A shipping data analysis revealing that Nigerian marketers are importing Dangote-produced fuel back into Nigeria via Togo's offshore trading hub has triggered a sharp denial from the refinery itself, escalating one of the most commercially loaded disputes in Nigeria's downstream sector this year.
Dangote Petroleum Refinery has strongly denied allegations that its petroleum products are being exported to Lomé, Togo, and later re-imported into Nigeria, describing the claims as "unsubstantiated" and "a tissue of lies," insisting there is no commercial or operational basis for such transactions.
The controversy originated from findings presented at a webinar organised by the Major Energies Marketers Association of Nigeria on June 19. Matthew Tracey-Cook of S&P Global Energy disclosed that Nigerian fuel marketers are increasingly importing refined petroleum products originally produced at the Dangote Refinery through the offshore ship-to-ship trading hub in Lomé, Togo, with the refinery's products accounting for between 70% and 80% of waterborne fuel volumes imported into Nigeria between March and May 2026.
Dangote's management challenged both the data and the logic. The refinery said its sales contracts and tender agreements expressly prohibit the resale or re-importation of its products into Nigeria, and argued that the economics of such a trade route make no business sense, noting that transporting products from the refinery to Lomé and back into Nigeria would cost between $82 and $90 per metric tonne, significantly reducing profit margins and rendering the transaction commercially unviable.
The refinery also argued that facilitating imports that compete directly with its own domestic production would be fundamentally self-defeating, given that its core commercial objective is to establish and maintain a leading position as a supplier of petroleum products to the Nigerian market.
The company added that it maintains comprehensive records of all product sales, including loading locations, nominated vessels, counterparties, and destination declarations, while compliance procedures are in place to enforce contractual restrictions on re-importation.

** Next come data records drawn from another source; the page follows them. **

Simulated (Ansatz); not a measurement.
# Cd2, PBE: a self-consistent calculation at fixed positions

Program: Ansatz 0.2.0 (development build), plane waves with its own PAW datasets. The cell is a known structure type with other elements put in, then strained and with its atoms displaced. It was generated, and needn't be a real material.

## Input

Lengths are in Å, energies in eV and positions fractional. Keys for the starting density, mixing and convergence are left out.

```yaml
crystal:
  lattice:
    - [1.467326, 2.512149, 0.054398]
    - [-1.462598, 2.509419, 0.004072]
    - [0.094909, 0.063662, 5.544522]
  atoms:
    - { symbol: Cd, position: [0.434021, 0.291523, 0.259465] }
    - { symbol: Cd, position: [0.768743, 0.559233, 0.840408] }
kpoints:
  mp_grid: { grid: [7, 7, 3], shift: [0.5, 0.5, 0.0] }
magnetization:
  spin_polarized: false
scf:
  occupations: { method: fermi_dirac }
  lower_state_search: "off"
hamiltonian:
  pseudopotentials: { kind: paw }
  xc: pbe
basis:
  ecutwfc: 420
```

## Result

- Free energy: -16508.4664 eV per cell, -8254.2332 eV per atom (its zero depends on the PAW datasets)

The dispute carries a pricing dimension that predates the S&P Global analysis. Some fuel importers had alleged in November 2025 that Dangote sells petrol to international traders at ₦65 cheaper per litre than the price offered to domestic marketers in Nigeria, creating the arbitrage incentive that makes the Lomé route commercially attractive to some operators.
NBS foreign trade data shows Nigeria exported petrol worth ₦105.5 billion to Togo in Q1 2026, confirming the scale of the westward flow of Dangote-produced fuel before any return journey is considered.
Dangote's management declined to identify the source of the claims directly but characterised them as motivated by commercial or political interests hostile to the refinery's growing market presence. The refinery that spent years fighting for the right to compete with importers is now fighting the narrative that it has become one.